May Mott-Smith (1879-1952) was a woman ahead of her time. In an era when the possibilities for women were extremely limited, the thrice-married Mott-Smith roamed across the globe, working as a painter, sculptor, jewelry designer, and travel writer. The watercolors by this intrepid traveler and unique woman painter continue to appeal to this day.
May was born in Honolulu in 1879. Her father, John Mott-Smith went to the Kingdom of Hawaii (it did not become part of the United States until 1898) after the California Gold Rush and worked as one of the first dentists on the island. He then became a politician, newspaper editor, diplomat, and land speculator. By the time he died in 1895, he left his seven children an estate worth about $300,000 including sugar plantations. May’s share was estimated between $60,000 and $90,000 (about 2 to 3 million in 2020 dollars).
May Mott-Smith began painting at 11 years old and studied art in Paris at Académie Colarossi and Mark Hopkins Institute in San Francisco. She exhibited her work at the Saint Louis Exposition (1904), the Panama-Pacific Exposition (1915; silver medal for jewelry), and the Panama-California Exposition (San Diego, 1915-17; bronze medal for bas relief), as well as in Paris, New York, Chicago, San Francisco, Los Angeles, and Honolulu. In addition to painting, sculpting, and designing jewelry, Mott-Smith created miniatures, plaques, and medals of famous people.

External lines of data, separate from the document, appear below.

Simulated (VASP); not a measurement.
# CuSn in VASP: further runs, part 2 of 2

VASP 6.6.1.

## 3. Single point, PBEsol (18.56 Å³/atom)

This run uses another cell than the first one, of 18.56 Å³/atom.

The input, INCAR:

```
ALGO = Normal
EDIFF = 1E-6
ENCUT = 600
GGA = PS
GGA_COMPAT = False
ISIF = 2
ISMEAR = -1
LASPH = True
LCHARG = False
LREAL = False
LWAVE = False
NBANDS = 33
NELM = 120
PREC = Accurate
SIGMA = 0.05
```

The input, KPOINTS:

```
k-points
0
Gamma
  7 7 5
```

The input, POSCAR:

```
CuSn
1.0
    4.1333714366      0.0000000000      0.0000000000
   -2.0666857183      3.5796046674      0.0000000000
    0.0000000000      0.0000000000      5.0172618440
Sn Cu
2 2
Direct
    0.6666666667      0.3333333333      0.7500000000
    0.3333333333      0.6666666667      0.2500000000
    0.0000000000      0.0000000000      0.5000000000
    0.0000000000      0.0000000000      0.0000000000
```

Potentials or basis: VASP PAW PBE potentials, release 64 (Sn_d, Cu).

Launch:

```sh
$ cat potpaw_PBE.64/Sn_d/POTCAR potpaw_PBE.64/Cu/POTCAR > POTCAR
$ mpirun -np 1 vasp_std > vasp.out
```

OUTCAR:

In the 1920s, she began to travel the world in search of artistic material, especially visiting places where most U.S. women would not dare to go. After a trip to Afghanistan, she wrote a pamphlet in 1929 entitled On the Khyber to Kabul. Her experiences in Soviet Russia yielded Roughing It in Russia On Twenty Dollars a Day. A Jamaican newspaper noted in 1934 that she was “one of the select few women who have invaded Devil’s Isle in Cayenne, the French convict settlement.”
Her most easily accessible literary work is Africa from Port to Port (1930) in which she described a two-year tour around the coast of Africa as a single woman. Her journey began in Tripoli, went west to Morocco and then south to Senegal and Cape Town, up the east coast of Africa (including Madagascar) and ended at Port Said. Mott-Smith’s writing gave a vivid eye-witness account of Africa in its mid-colonial stage, with its dirty hotels, impassable roads, and boisterous street scenes. Although she displayed the typical prejudices of her time, her travelogue remains a valuable resource. One reviewer noted that “she has an observing eve and a bright pen, besides a camera, which she used generously and cleverly to illustrate her story.” Her book was illustrated by Al Hirschfeld (1903-2003), later a world-famous caricaturist.
Wherever she traveled, Mott-Smith painted the local scenery and native inhabitants, often with a broad free technique and loose brushwork. Some examples of her exotic subject matter include scenes set in China, Afghanistan, Switzerland, Italy, Croatia, and Africa. In 2016, her watercolor “View of Hong Kong Harbor” sold for $7,750. She also painted domestic scenes and landscapes.
Mott-Smith spent her declining years at the Windermere apartment house (West 57th St. and 9th Ave.) in New York City from 1944 until her death in 1952 at age 73. She was buried in Oahu Cemetery, Hawaii.